In Morgantown, West Virginia, where WFP launched its chapter just two years ago, every member of the party’s seven-candidate slate — which included five incumbents, one write-in candidate, and a newcomer against a former council member — was elected to City Council in April. 
The party’s Texas chapter helped elect former City Council Member Stephen Mason as mayor of Cedar Hill; Mason is the city’s first black mayor. The WFP also backed three successful candidates for city councils in LancasterDeSoto, and Balch Springs
In Pennsylvania, the state’s WFP chapter backed Philadelphia Mayor Jim Kenney’s reelection bid, and supported Gym, the Democratic City Council member who endorsed Brooks, and insurgent Democratic candidate Isaiah Thomas, who is running for City Council, in their primary races. Monica Taylor, who the party backed in a May primary, will head to the general election for Delaware County Council in November.
The Oregon WFP helped elect a total of 28 candidates across five counties in Oregon. They include 24 pro-public school officials who are now serving on school and community college boards, as well as four Parks and Recreation board members in Willamalane and Tualatin Hills. Ahead of the May municipal election, the state chapter conducted candidate training and helped coordinate staff and volunteers who knocked on 1,500 doors and sent 2,500 text messages. 
In Denver, Colorado, five of six people who ran on the WFP slate in June were elected to City Council. Among them is Candi CdeBaca, the Council’s first ever democratic socialist, who was also backed by the DSA. The social worker and activist, who was connected to WFP through one of their weekend candidate trainings, defeated a two-term incumbent who was previously the top fundraiser in one of the city’s most expensive districts. She has already made an impact: This summer, she led the Council in opposing a total of $10.6 million in contracts from two private prison companies seeking to run halfway houses for the city. 
What WFP is demonstrating through its chosen candidates, said Maurice Mitchell, the group’s national director, is that “in every single region of the country, we’re running on a brazenly, unapologetic, progressive agenda, with grassroots folks who represent their communities, and are running grassroots volunteer-focused and volunteer-powered campaigns. And they’re winning.”

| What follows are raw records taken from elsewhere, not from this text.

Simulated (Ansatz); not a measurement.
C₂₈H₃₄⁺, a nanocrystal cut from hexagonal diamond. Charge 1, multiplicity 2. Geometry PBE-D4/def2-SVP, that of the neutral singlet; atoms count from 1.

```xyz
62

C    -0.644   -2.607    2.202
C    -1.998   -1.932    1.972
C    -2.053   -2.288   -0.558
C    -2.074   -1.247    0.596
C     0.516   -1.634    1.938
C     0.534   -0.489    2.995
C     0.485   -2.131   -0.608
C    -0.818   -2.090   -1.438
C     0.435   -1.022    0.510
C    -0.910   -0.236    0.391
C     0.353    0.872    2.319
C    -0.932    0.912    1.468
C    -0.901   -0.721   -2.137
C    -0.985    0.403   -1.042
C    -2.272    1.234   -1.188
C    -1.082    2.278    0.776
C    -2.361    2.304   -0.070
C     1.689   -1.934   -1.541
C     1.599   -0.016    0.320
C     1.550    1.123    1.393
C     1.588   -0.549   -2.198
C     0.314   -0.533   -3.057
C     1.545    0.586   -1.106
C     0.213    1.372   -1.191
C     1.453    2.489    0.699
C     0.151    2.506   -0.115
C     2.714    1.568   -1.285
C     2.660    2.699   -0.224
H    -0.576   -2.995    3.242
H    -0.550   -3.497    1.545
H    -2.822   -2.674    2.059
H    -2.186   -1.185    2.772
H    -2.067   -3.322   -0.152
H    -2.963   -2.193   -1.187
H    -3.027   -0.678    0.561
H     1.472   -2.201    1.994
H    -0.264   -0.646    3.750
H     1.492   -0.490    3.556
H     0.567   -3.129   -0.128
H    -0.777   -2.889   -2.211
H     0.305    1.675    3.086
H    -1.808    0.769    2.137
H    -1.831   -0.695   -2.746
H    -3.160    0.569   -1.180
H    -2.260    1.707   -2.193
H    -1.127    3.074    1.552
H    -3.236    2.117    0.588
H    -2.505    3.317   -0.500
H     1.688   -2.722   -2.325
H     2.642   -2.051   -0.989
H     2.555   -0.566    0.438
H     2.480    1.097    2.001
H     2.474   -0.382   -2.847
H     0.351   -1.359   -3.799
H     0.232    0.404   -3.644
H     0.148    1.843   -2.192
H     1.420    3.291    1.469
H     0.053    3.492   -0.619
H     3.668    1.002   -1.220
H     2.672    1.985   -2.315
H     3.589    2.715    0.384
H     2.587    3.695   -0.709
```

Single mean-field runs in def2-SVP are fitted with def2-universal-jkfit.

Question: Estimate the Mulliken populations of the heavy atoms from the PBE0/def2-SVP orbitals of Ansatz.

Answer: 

THROUGH CANDIDATE TRAININGS and workshops, WFP works hand in hand with established and upcoming leaders in communities that already have strong organizing roots but might lack the resources to effectively translate that power into office.
This type of work couldn’t be done without the trust WFP has cultivated in communities where it has chapters, said Abdullah Younus, DSA National Political Committee member and former co-chair of NYC-DSA. The party “has a lot of institutional knowledge, holds a lot of relationships, and can provide infrastructure and rigor that was otherwise unattainable for local grassroots groups previously — or maybe not attainable at the same level as it can be,” he said. 
They work in conjunction with local grassroots groups as well as national political and activist organizations, like DSA; Run For Something; Sister District, which provides services like fundraising, canvassing, and phone banking for candidates running in state legislatures controlling redistricting in 2021; and Forward Majority, which focuses on flipping state legislatures in areas with heavy gerrymandering and evidence of voter suppression. 
In Phoenix, for example, WFP worked with the Campaign for Better Neighborhoods, a group that organizes around local races on issues like education and government accountability, to contact 15,000 voters before Garcia’s May runoff election. The candidate, who came to the U.S. from Mexico at age 5, already had deep ties in the community. He had a reputation as a respected and effective activist through his work with Puente, the grassroots human rights organization that challenged Arpaio’s policing. 
The goal, in some ways, is to fill in for a Democratic Party that now more or less ignores state and local elections, and even more so municipal elections, which are largely nonpartisan and therefore off-limits for the national party. “What we’re doing is stuff that at one time the Democratic Party did,” Andy Cockburn, who chairs the party’s West Virginia chapter, said. “Over the last 20 years or so, that has completely disappeared here. The state party in the November election — the only campaign they did was a series of mailers all for Joe Manchin for Senate.” 
But the objective, also, is to make room in politics for people who are often neglected by a political system that is too often beholden to corporate dollars. 
“We’re interested in building institutions and building infrastructure, before, during, and after,” Mitchell said. “So after an election, even in a scenario where there’s a loss, because of the way that we conducted the election, we surfaced grassroots leaders who otherwise wouldn’t be involved in politics.” 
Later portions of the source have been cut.